Neither form is re-interpreted as YAML: a secret value containing special characters (e.g. #, :, {) is safe.


emit

The emit block configures where telemetry is sent.

emit:
  telemetry:          # product telemetry (Portkey/LangSmith signals)
    otlp:
      endpoint: ${GC_OTLP_ENDPOINT}
      instance_id: ${GC_INSTANCE_ID}
      token: ${GC_OTLP_TOKEN}
  self:               # optional: self-observability (bridge's own metrics/traces)
    otlp:
      endpoint: ${META_OTLP_ENDPOINT}
      instance_id: ${META_INSTANCE_ID}
      token: ${META_OTLP_TOKEN}

emit.self is optional. When unset, self-observability signals are sent to the same endpoint as product telemetry, tagged so they are distinguishable.

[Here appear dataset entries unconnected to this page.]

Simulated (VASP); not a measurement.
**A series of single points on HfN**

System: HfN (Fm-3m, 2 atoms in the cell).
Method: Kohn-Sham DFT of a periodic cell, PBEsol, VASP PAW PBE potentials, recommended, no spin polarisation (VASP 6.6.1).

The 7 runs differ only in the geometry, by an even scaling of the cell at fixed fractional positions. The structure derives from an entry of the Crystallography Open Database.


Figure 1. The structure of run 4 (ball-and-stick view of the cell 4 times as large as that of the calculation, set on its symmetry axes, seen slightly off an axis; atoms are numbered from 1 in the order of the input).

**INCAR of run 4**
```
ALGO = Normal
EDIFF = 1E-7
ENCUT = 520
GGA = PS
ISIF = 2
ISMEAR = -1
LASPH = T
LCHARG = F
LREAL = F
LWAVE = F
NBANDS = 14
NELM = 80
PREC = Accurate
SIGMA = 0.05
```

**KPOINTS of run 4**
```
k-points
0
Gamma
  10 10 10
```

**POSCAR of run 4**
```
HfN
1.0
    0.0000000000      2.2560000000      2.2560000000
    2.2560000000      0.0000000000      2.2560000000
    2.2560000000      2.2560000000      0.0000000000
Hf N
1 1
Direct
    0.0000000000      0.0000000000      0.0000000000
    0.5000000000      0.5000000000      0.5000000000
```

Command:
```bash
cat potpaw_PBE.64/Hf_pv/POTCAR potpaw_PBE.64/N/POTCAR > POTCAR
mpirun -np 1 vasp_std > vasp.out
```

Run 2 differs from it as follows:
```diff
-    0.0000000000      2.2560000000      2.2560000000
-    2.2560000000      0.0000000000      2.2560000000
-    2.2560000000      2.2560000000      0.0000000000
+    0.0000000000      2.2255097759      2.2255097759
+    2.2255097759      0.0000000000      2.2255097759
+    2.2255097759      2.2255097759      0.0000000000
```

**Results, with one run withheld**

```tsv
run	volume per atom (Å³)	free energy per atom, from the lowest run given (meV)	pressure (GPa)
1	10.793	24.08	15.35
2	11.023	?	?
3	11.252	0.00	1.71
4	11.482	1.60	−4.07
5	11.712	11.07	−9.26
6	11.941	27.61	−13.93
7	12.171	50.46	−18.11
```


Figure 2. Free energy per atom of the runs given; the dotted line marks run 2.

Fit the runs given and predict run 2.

Endpoints must be https:// (or loopback for local dev). For an in-cluster Alloy receiver that accepts cleartext over the pod network, set allow_insecure: true — but only with empty credentials (the collector holds the Grafana Cloud credentials, not the bridge).


identity

The identity block sets OTLP resource attributes that are applied to every emitted signal.

identity:
  service_namespace: genai-otel-bridge
  deployment_environment: ${ENV}    # e.g. dev, staging, prod

These three resource attributes (service.name, service.namespace, deployment.environment.name) are in the Grafana Cloud Loki default label set, so they become stream labels. They consume 3 of the 15 default stream-label slots — leave headroom when adding indexed log attributes.


ha

ha:
  coordinator: lease      # lease | none
  checkpoint: configmap   # configmap | file
  • coordinator: lease — Kubernetes Lease leader election. Required for multi-replica HA. The bridge uses coordination.k8s.io/v1 via client-go; RBAC is created by the Helm chart.
  • coordinator: none — single-replica / dev. The process always acts as leader.
  • checkpoint: configmap — watermarks stored in a Kubernetes ConfigMap (genai-otel-bridge-checkpoints). Required with coordinator: lease — the file checkpoint is per-pod and not shared across replicas.
  • checkpoint: file — local file (dev / non-Kubernetes only). Not safe with coordinator: lease.

queue

queue:
  max_batches: 256     # per-loop queue depth (batches)
  max_batch_bytes: 1048576   # per-batch size cap (~1 MiB)
  emit_workers: 1      # must be 1; validated at startup

The queue is bounded and blocks on full (backpressure, not drop). At approximately one batch per minute this gives roughly four hours of backlog before the queue blocks the scheduler. emit_workers must be 1 to preserve per-loop ordering and monotonic watermark advance.


sources

The sources list configures one or more vendor integrations.

sources:
  - type: portkey
    enabled: true
    base_url: https://api.portkey.ai/v1
    source_instance: portkey-${ENV}
    auth:
      header: x-portkey-api-key
      value: ${PORTKEY_API_KEY}
    rate_limit:
      rps: 1
      burst: 3
    loops:
      analytics:
        enabled: true
        cadence: 60s
        window: 50m
        bucket_settle: 10m
        max_backfill: 90m
        metric_prefix: portkey_api
        graphs: [requests, cost, tokens, latency, errors]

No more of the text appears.